Re: math behind 3d nonelastic collision

Yes, you have the physics down pretty good. The way I did it when I made this learning project was to convert my momentum vectors from an (X, Y, Z) coordinate system to a ('collisionNormal', BiNormal, 'Tangent') system to resolve collisions. That's kind of my own nomenclature and I didn't concern myself with the bN because pool is essentially a 2d endeavor as far as linear motion is concerned . My 'collisionNormal' is the same as your 'vector of contact'. I converted them just like you with the dot product.
So now you have a cN component of the momentums.
Azrael pl: Can someone tell me then, how can I calculate in 3d the amount of Momentum vector that should be applied to another object ?
Both balls must lose there cN components as they can no longer travel 'into' each other anymore, yet 'conservation of energy' requires no loss of combined momentum here. It turns out that as in real life they simply swap cN components. They give up their energy in that direction to each other. This is not dissimilar to simply negating an x or y value in 2d to 'bounce' a ball off a wall. Once swapped, convert momentums back to (X,Y, Z) coordinate system.
Azrael pl: the other thing that concerns me is how that model will react if one of the objects is static, and even more: has mass sygnificantly greater than the object that hits it.
Now the new momentum divided by mass gives a new velocity in the proper direction. Proper velocity works itself out if you store and manipulate momentum. Per Newton: velocity = momentum / mass. If before the collision, the momentum was zero, after collision it will be in the direction of the other balls cN. If heavy mass, velocity will be low, if light mass, velocity will be fast.
If it helps, here is the code from the pool game I made... (go easy on me.. I used the word 'lineal' when I meant 'linear' :)... * embarrassed* ). Also, since pool on a flat level surface is essentially a 2d operation, the 3rd component wasn't needed for my purposes but if you convert the 3d vector from xyz to cN,bN,T, ultimately, you would still just swap cN components like I did & convert back.

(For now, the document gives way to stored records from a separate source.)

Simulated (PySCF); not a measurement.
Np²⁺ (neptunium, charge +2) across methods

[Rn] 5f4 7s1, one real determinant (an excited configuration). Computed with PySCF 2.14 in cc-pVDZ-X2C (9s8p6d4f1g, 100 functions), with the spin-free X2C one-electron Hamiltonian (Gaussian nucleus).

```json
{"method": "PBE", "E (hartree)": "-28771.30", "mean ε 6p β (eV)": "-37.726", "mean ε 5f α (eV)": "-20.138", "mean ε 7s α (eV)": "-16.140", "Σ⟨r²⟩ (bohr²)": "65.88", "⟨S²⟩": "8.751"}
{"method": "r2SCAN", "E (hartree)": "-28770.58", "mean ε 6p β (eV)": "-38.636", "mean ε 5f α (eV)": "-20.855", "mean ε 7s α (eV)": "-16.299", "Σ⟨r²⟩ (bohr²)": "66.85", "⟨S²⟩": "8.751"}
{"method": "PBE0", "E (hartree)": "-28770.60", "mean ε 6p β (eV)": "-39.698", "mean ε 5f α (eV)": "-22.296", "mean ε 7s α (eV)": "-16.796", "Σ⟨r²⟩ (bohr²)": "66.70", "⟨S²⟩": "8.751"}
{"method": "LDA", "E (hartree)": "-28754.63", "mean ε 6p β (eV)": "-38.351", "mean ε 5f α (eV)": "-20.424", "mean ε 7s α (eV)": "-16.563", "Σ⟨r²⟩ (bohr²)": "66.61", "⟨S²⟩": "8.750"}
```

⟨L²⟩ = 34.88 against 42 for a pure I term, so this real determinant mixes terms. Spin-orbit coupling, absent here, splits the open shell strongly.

Re: math behind 3d nonelastic collision

Wow, tank you both very much.
I've never got such good answers in such a short time :)
I'll try to adapt Steves code(thanks again there:)), but from what i've already noticed, is that actually dot product should be used in my 3rd step not in first (between collision normal and momentum of the object). So this is the main thing i was not sure of :)
And Deedub, thanks for reminding me a few things. I also thought about Conservation of Momentum as i think it'll be usefull when in one 'update' I'll detect a collision of more than two objects together. Not keeping track of how many object have been hit would cause a drastic increase in overal energy. At least that's the way i see it :)
When I'll have some results and if the topic won't be closed by that time i'll make you know how it turned out:)




Re: math behind 3d nonelastic collision

Thanks Steve...you finally put me on the right track after Googling and reading a lot of garbish....